Why, oh why, can't we get a better press corps, for the millionth time
PART 2—PUNDIT’S LAMENT: Michael Kinsley penned a familiar old saw: Republicans play the game better. (For Kinsley’s column, click here.) These tired old tales pretty much type themselves. But here’s the way Kinsley put it:
KINSLEY (8/23/08): With so much going their way in this election, the biggest challenge the Democrats face is simple: The Republicans just play the game of presidential politics so much better. They play it with genius, courage, creativity and utter ruthlessness.
Kinsley forgot to include an obvious fact: It’s remarkably easy to “play the game well” when the press corps is willing to play on your team—for example, when major pundits like Jonathan Alter were willing to type “invented the Internet” and act like such “genius” claims made sense (see THE DAILY HOWLER, 8/25/08). Today, Alter tells us that Gore never said it. But uh-oh! Back when it actually mattered, he said something quite different.
It’s amazingly easy to play the game well—when mainstream journalists help you that way. Kinsley, in his upper-class aerie, is of course unaware of this part of the game. Although, in fact, he does blame the press. Or at least, he pretends to do so.
D'ya think?
The Joan Shorenstein Center on Press, Politics, and Public Policy held a talk, moderated by Judy Woodruff, between the Sunday show honchos-- Brokaw, Bob Schieffer, and George Stephanopoulos. Discussing McCain's success in the Republican primaries, Brokaw attributed it to the candidate's "indomitable will," and opined that McCain won by simply being "the most authentic...he wasn't trying to reinvent himself."
This is not only wrong, but diametrically, screamingly wrong. It's not a difficult point--McCain won the primaries specifically by reversing himself on taxes, immigration, the religious right, and virtually every other issue important to the hard right. These policies were not only blazingly visible--Mitt Romney and others called him on it loudly during the Republican debates--but obviously destructive, as the last eight years have proven.
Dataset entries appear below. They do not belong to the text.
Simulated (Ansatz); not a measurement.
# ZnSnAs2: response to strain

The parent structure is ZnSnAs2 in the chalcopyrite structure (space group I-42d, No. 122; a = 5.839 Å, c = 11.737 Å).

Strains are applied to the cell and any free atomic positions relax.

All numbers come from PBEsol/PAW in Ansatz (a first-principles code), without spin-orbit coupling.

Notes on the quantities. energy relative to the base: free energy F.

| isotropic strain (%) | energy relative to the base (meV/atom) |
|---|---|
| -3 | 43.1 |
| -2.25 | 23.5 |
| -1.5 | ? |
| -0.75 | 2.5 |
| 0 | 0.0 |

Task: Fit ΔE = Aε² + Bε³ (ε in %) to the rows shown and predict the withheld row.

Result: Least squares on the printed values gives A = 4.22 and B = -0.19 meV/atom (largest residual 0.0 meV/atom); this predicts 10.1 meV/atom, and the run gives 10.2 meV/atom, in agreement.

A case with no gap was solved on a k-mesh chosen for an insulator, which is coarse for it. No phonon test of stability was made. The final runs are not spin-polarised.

And yet, here is Brokaw saying of the candidate who by far has done the most to change his positions that McCain was "the most authentic...he wasn't trying to reinvent himself." Remember, this isn't old, retired, mildly irrelevant Tom Brokaw. This is the new (for now) host of Meet the Press, and certainly someone who will be a prominent figure in the coverage of the allegedly most-liberal cable network during the elections.